Polska Grupa Energetyczna, Poland's largest power company, said Tuesday stricter environmental regulations meant it would try to make its coal-fired plants more efficient and accelerate the diversification of its generation assets, including by adding offshore wind to its portfolio.

Rising CO2 emissions allowance prices had caused PGE to write down the value of its lignite-fired generation assets and start revising its long-term strategy, CEO Marek Woszczyk said Tuesday.

"In particular, it is necessary to implement a profound restructuring and far-reaching efficiency improvements," Woszczyk said at a news conference.

While lignite-fired generation remained PGE's most profitable business, Woszczyk said those assets will be hardest hit by the EU's climate policy, which has caused the company to review its outlook for the segment.

Spot baseload wholesale electricity prices down 15% year on year in the second quarter caused PGE to book recently Zloty 8.8 billion ($2.3 billion) in non-cash charges for the period.

The largest single impairment, of Zloty 5.1 billion, was booked on its lignite-fired Turow plant, with the company writing off 92% of its book value.

PGE also wrote off 18% of the value of its 5.3 GW lignite-fired Belchatow plant, incurring a Zloty 3.1 billion impairment charge.

The impairments were based on a range of assumptions including that wholesale electricity prices would increase by 20% by 2020, CO2 emission allowance prices would see a 2.5-fold rise by 2020, and that hard coal prices would remain flat until 2018, with mild growth thereafter.

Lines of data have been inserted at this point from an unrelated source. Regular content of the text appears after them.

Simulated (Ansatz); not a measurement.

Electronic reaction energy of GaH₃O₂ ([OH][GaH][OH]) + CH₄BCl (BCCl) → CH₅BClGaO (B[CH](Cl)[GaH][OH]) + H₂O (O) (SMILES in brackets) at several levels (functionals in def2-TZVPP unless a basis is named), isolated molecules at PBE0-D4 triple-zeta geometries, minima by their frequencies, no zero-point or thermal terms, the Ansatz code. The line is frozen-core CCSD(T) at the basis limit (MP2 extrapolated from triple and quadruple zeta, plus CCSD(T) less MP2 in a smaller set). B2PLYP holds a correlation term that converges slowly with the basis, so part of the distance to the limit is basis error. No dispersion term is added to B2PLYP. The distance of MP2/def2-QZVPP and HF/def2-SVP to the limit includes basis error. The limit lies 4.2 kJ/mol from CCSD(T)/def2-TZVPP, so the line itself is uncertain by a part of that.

"We will concentrate on cost efficiency in lignite in order to stay competitive but it is a higher carbon emission technology and that is the challenge for us. So far, in terms of Belchatow we are successful. We have to do something about Turow. This is under strict review," Woszczyk said.

The strategic review could be completed by the end of the year, Woszczyk said, adding the company has decided to target an additional Zloty 1 billion in expenditure cuts after 2016, on top of the Zloty 1.5 billion announced in May last year.

Woszczyk said PGE had no intention of abandoning its major generation investments in Opole and Turow but would cut some modernization investments.

Woszczyk said PGE may divesting non-core assets, including its telecoms unit, but would also look at its combined heat and power plants.

From April-June, PGE generated 13.1 TWh of electricity, flat year on year. Lignite-fired production rose 3% to 9.38 TWh due to the return of Belchatow's Unit 11 following modernization.

Lignite accounted for 72% of PGE's output. Hard coal-fired production fell 17% to 2.69 TWh due to the outage of Opole's unit 4 from October to February and lower demand for Opole and Dolna Odra from the transmission system operator PSE.

Hard coal-fired generation accounted for 21% of PGE's total generation.

Gas-fired generation increased 31% year on year to 0.33 TWh due to reinstated state subsidies for cogeneration plants. Biomass-fired generation fell 3% to 0.33 TWh but wind output rose 14% to 0.16 TWh due to better weather conditions.

Hydro generation fell 7% to 0.13 TWh due to the worse hydrological conditions and and lower demand from the TSO caused pumped storage output to fall 11% to 0.08 TWh.

The availability of PGE's generation assets from January-June improved year on year, with lignite reaching 85.9% from 80.9% and hard coal at 90.5% from 85.2%. Their load factor fell, with lignite dropping to 85.3% from 85.7% and hard coal down to 65.6% from 69.7% due to lower demand from the TSO.

PGE supplied 9.41 TWh of electricity in the second quarter, down 2.6% year on year as a 3.6% fall in supplies to business customers offset a 1.4% rise to households.

The company spent Zloty 3.3 billion in capex in January-June, up 49% year on year due largely to the ongoing construction of two 900 MW units at the hard coal-fired Opole plant, which are now 20% completed.

PGE commissioned the 40 MW Karwice wind farm in July and expects the 90 MW Lotnisko, 76 MW Reszko II and 12 MW Kisielice II wind investments to be commissioned by the year end.

PGE recorded a net loss of Zloty 6.15 billion ($1.6 billion) in the second quarter because of the impairment charges on its lignite assets.

Excluding those impairments, it made a net profit of Zloty 1.1 billion.